“Hmm, that’s strange, it smells a little like something’s burning,” I thought vaguely to myself, then quickly dismissed the fleeting notion as I went back to wiping out kitchen cabinets at our friends’ house, while Kent helped load their moving truck.
Moments later, I really smelled smoke.
What happened next was over and done in mere seconds, but the series of events is indelibly etched in my brain. It happened like this:
- I turned around to seek the source of the acrid odor, and at that instant, the mountain (it seemed) of packing paper which had been sitting on the stove ignited into flames. I wondered, bewildered, how the paper was on fire.
- Then I noticed that the knob for one of the stove burners was boldly set on Hi. For what seemed like eternity, but could have only been a split second, I puzzled over how that could possibly have happened when I was alone in the kitchen and hadn’t touched the stove.
- It felt like impossibly slow, muddled thinking as I finally understood that a flap on the box I had slid out of the way a few minutes earlier must have caught on the burner control. It was a simple act of inattentive carelessness. It was my fault.
- As panic battled with the unfolding confusion for attention in my brain, I picked up a stack of the burning paper and tried to blow out the flames, which was a little like trying to blow out a Duraflame log. It wasn’t happening. Even if it had worked, there was still more paper incinerating itself below.
- Adrenaline pumping, I yelled in full panic mode, “Fire! Fire!” as I dashed back and forth to the sink three or four times to throw every shred of the flaming paper under water.
- Just when I thought I was done, I noticed that a lone sheet had dropped to the floor, still ablaze, and threatened to engulf the dish rag hanging on the front of the stove. I dove to capture the stray offender and save the imperiled dish rag, along with anything else flammable in the vicinity.
- At some point Kent and our friends arrived on the scene, but I already had things under control. Kent patted me on the back saying “good job, ‘Niquey, good thinking.” He told me later that he didn’t think I even knew he was there, so focused was I on dousing the burning paper. But my senses were hyper-aware. I took in everything in more detail than seems possible, just like in the movies when things happen in slow motion. Slow motion is exactly what it felt like.
- Finally, realizing I was shaking, I sank to the step stool I had been standing on when it all began, burying my face in my hands out of sheer relief that I had not actually set my friends’ home on fire, while they consoled, “It’s okay, Mo. It’s okay.”

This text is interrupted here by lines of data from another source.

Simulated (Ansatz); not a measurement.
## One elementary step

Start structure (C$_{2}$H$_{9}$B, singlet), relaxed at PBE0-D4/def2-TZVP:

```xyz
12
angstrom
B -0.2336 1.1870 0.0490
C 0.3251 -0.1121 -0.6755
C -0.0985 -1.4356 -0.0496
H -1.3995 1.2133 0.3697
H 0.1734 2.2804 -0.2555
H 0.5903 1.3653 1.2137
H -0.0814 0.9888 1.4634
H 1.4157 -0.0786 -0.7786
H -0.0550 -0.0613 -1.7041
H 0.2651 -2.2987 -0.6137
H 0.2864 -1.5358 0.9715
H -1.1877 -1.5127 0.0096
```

- As I surveyed the charred paper that littered the floor, I felt simultaneously thankful that no damage had been done (except to my psyche), grateful for incredibly understanding friends, and guilty that the extra time I would now have to spend cleaning up the mess meant that much less I’d get done in the rest of the house. So much for “helping.”
I always knew I was a menace in the kitchen. I just always thought it only pertained to actually cooking. So if I ever offer to help anyone move, you might want to insist that I bring along my own personal fire extinguisher. Just in case.